The true cost of police impunity can never be measured. It is a cost borne by civilians, with their very lives.
But nothing has stemmed the violence. Because nothing the City of Chicago provides offers true oversight of the police. The problem is not one of ineffectiveness, but of complicity – by design and not by coincidence. When seeking redress by any means but a civil suit, survivors are confronted with the false promise of accountability posed by the Independent Police Review Authority (IPRA), which justifies even the most questionable of shootings and relates to complainants in a way many describe as adversarial and re-traumatizing.
To unpack the facts of how police violence is provided cover by the agency tasked with police accountability, Truthout launched a four-part investigation into the IPRA, which was formed in 2007 out of debate and community desire for harm reduction. The reporting does not seek to stir the ashes of high hopes gone up in flames, but to help light the fire of new ones.
Systems justifying the current violence allow it to continue, as shooters like Servin not only remain on the force: They are often rewarded for the very shootings that are settled with large sums in civil court.
As a supplement to the most recent installment of Truthout’s series, the visualizations above were created to depict two years of the cost of police lawsuits paid by the City of Chicago. In juxtaposition is the system of misconduct complaint processing, which purges the vast majority of allegations prior to investigation. Among cases that are pursued, penalties representing more than a slap on the wrist are rarely administered.
“It is as if his life didn’t even count, as if he was trash.” – Laura Rios, mother of 14-year-old shooting victim Pedro Rios Jr., in Part I of the series
The picture is one of mixed messages on the surface, with massive sums of money spent to account for police wrongs, while misconduct allegations en masse go ignored. But the portrait is indeed a unified one: of impunity. Police violence occurs and is allowed to continue. There is a price to pay, but the cost is absorbed elsewhere.
Unlike the taxpayer monies recorded above, the true cost of police impunity can never be measured. Unabsorbed by any real oversight, it is a cost borne by civilians, with their very lives and the lives of their children and loved ones.

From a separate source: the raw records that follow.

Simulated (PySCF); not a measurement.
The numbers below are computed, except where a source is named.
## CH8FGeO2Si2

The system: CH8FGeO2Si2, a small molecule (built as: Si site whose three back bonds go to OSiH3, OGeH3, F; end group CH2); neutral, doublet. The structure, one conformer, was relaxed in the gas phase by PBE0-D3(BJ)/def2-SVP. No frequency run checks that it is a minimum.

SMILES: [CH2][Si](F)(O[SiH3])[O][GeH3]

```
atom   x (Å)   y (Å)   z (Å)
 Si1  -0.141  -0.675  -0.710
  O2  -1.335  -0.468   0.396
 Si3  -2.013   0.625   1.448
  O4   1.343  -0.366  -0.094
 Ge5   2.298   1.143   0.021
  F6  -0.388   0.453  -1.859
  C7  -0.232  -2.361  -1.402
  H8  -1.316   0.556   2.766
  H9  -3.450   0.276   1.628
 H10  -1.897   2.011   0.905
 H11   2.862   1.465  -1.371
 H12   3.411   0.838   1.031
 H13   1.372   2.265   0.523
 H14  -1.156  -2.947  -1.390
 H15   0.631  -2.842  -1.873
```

The price is paid as well by civil society at large, never to benefit from the unknown talents of bright young women like Rekia Boyd, who planned to become a nurse, and young men like Freddie Gray, who might have become a comedian or simply remained the guy who occasionally got into trouble and bought ice cream for children – or not. Everyday people pay the price, every day, for a system they are already forced to fund in taxes – one that endangers civilians and enforces the culture of impunity every time it succeeds in protecting officers from accountability.
A tireless champion of his younger sister, Martinez Sutton spoke to media, after the man who shot Boyd walked free, saying, “My sister was 22 years old. She would be 25 right now if she was living. She will never come back. We’ll never be able to hug and kiss her no more. We’ll never be able to say ‘Rekia, I love you.’ … We’ll never be able to see that smile again.
“Not only did he take away my sister’s life, he took a piece of all of our lives away. Do you know how bad that hurt?”
For more on the experiences of families and survivors navigating the aftermath of police violence, visit Truthout’s series, resuming with a final installment later this month.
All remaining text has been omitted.